It is a REAL bug. However, I did not understand the circumstances correctly.
If a full reload is required, the following sequence happens:
- The dump is transmitted from the master to the slave
- The ulog is initialized with the serial number information
- The database is loaded into temporary files with a ~ filename
Issue: if the database load does not complete, the ulog serial number has already been set, so the slave can run with an older database yet report that it is current.
I need to research further… the code doesn’t look like this situation should have been possible unless the “time jumped” or something happened in parallel which should not be possible under normal circumstances.
I am beginning to suspect I lost track of the state and was flipping states but had forgotten to quiesce a full propagation in-progress…
Ignore this bug report until I can find the issue and/or reproduce the situation.
The new iprop dump / restore code has a significant bug (my patches could not have contributed to this issue)…
From what I can discern, when a FULL RESYNC is required, the admin server will check if a dump already exists with the serial/timestamp in the ulog (so far so good). However, I think the check must be flawed… I upgraded from an earlier version and still had slave_datatrans_* files from before with older entries. Furthermore, I had restarted the ulog (since the stock code doesn’t preserve the ulog, I have to assume I might have to update from a slave to a master and that will force a re-init of the ulog). So, in essence, even the last slave_datatrans file might have had a sno/timestamp, but it shouldn’t match anything in the ulog… a couple updates come in, and now the serial numbers are “in range”.
Now, here’s where things go completely awry…
The slave got an old database copy, but the updates applied since were new.
I am not sure if it picked up the updates from the older slave_datatrans_<hostname> files or if the problem was the reinit and the sno/timestamp check not being sufficient, but the result was an old database and the ulog being reported after the transfer was the CURRENT sno/timestamp.

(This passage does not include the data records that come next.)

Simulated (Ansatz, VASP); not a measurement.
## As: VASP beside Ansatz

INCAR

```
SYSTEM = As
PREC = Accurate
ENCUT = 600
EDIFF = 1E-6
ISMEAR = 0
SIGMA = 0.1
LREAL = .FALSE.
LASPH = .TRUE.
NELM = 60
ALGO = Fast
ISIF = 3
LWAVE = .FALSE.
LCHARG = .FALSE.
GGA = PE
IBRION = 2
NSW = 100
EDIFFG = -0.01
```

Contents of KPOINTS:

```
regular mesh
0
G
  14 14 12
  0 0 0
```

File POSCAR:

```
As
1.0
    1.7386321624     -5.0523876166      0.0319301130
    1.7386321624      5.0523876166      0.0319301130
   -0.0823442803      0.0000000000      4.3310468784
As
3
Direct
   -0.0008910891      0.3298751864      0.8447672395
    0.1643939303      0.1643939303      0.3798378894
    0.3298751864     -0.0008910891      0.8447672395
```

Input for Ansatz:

When I checked from_master on the load, it looked like the new db sno… so I know the problem was with the dump/transfer (a section of code I did NOT change with my patches).
I will try to delve into the problem further, but one should assume a slave will need to be promoted to a master on occasion and other slaves will be redirected to that master after having received updates from other sources, so this is a data integrity bug… (I’ll send a patch if I figure out the cause, but all indications is it is not related to my prior patches but somehow related to the new conditional dump code; it certainly was a very lazy sno check, though from first glance I thought it would be ok, but perhaps it really needs to be a proper ulog check…)